Nicola Sturgeon has four years to save her neck.

Scotland seemed ready to teach the SNP a lesson about accountability. We knew that. No one realised quite how ready Scotland was. The general election result was seismic in many ways in many parts of the UK, but north of the border it hit a magnitude of 10: naw to a second independence referendum, no more gravity-defying Nat heroes, a brutal response from a nation that has tired of constitutional engineering and wants someone to attend to the basics.

Alex Salmond and his close friend Tasmina Ahmed-Sheikh went. Westminster leader Angus Robertson went. John Nicolson, that cocky enemy of a free press, went. The dominos tumbled and kept tumbling. The messages from Tory and Labour friends grew more excitable and more disbelieving as the night wore on. "Keep watching," texted Ruth Davidson at 2.30am, "you might have a Tory MP in Stirling [my hometown, SNP 2015 majority 10,480]. Gordon’s getting tasty."

Stirling, once the stamping ground of Michael Forsyth, went Conservative for the first time in 20 years. Gordon meant Alex Salmond, which seemed unthinkable even as the unthinkable continued to happen. The SNP’s greatest leader was not spared. The night of the long claymores brought down the tallest of poppies.

In the end, an astonishing 21 out of 56 SNP MPs were fired by the voters, only two years after most of them had been handed the gig in the first place. "Not up to it," as Attlee would have put it.

Why? Well, Nicola Sturgeon won’t say it publicly, but her demand for a second independence referendum only three years after the first angered a great many voters who had asked the Nats to stand up for Scotland at Westminster rather than seek to rip it out. It was a catastrophic misjudgment by an otherwise canny leader. She and her colleagues were told, again and again, that the school-gate chat suggested a frustrated electorate felt taken for granted and had grown tired of the SNP’s one-track politics. As reports emerged showing numeracy and literacy rates falling despite ten years of Nationalist government, Scots wondered what they were getting from the deal. They have made up their minds: not enough.

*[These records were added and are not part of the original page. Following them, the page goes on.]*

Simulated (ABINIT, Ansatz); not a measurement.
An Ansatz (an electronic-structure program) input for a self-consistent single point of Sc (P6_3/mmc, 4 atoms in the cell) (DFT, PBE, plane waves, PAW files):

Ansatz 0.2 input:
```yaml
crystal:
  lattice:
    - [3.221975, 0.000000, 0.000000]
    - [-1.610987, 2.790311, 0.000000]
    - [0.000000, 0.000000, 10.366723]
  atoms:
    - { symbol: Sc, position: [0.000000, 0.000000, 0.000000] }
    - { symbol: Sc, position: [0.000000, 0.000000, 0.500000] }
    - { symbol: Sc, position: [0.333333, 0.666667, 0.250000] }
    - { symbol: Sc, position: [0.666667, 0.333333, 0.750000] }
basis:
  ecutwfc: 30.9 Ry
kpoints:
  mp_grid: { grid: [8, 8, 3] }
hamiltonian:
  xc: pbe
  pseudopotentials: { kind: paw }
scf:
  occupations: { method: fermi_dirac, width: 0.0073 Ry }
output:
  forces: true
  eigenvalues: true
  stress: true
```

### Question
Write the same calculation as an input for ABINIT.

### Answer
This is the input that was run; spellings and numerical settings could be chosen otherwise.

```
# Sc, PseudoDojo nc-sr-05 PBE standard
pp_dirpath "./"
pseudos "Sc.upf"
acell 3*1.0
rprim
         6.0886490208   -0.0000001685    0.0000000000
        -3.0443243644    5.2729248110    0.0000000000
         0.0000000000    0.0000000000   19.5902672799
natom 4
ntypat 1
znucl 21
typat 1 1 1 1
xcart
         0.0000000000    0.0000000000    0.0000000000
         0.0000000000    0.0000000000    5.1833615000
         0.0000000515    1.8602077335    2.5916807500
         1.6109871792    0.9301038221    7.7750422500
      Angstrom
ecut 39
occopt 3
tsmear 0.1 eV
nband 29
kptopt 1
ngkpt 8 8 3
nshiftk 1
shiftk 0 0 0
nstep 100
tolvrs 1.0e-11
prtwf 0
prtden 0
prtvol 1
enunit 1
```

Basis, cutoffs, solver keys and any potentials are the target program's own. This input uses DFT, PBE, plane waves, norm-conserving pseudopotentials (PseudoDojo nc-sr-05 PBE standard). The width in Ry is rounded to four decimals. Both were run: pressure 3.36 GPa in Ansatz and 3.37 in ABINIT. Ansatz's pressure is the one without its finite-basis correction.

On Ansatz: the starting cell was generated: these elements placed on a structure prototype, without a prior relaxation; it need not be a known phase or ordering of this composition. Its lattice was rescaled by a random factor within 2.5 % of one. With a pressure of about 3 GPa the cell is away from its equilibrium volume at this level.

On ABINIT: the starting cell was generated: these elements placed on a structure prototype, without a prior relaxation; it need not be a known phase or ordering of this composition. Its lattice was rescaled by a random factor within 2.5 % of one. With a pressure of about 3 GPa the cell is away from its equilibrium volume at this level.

As Sturgeon’s deputy John Swinney said, the proposal for a second referendum played a "significant" role in the result. "We will take time and care to reflect on the outcome of this result. But we have to acknowledge that the question of a second independence referendum was a significant motivator of votes against the SNP in this election, and we have to be attentive to that point." Bit late, but yes.

By any normal account, the SNP had a reasonable evening, winning a substantial 36.9 per cent of the vote and 35 out of a possible 59 seats. But they will be judged by their own previous high standards: this meant a loss of 21 seats and a drop of 13 percentage points since 2015. The Tories, meanwhile, doubled their share of the vote to 28.6 per cent, and even poor old Scottish Labour found itself up by 2.8 points at 27.1 per cent, going from one seat to seven. The Lib Dems leapt from one seat to four.

This was Davidson’s night, as her broad smile on the small hours TV screen made clear. Her (latest) achievement cannot be overstated: in a land where the word ‘Tory’ is still often used as a curse, she has detoxified the brand, produced a thumping success even as Theresa May fouled up across the rest of the UK, and has set up the possibility of a true electoral earthquake in the devolved elections of 2021. It is not yet clear where Davidson’s ceiling lies, if it even exists, but she has fans in interesting places. If she announced tomorrow that she had decided to lead a UK version of En Marche!, she would have the money and backing to do it.

Nicola Sturgeon has four years to save her neck – in the cold light of 9 June that doesn’t feel like an overstatement. "Indyref2 is dead. That’s what’s happened tonight," said Davidson. She’s right. And a Unionist majority at Holyrood in 2021, which now seems inevitable, will seal the deal. Scots desire strong, effective and accountable government no less than anyone else. They have spoken, loudly and clearly.

Can the Nats deliver? Can they genuinely set aside their raison d’etre and make some enemies in the name of public service reform? Is Sturgeon a First Minister for the whole nation, with the same concerns and passions as its people, or, as someone who joined the SNP while still in school, can politics only ever be a route to the One True Goal? We are about to find out. That is the challenge that now confronts her. Game on.

Chris Deerin is the New Statesman's contributing editor (Scotland).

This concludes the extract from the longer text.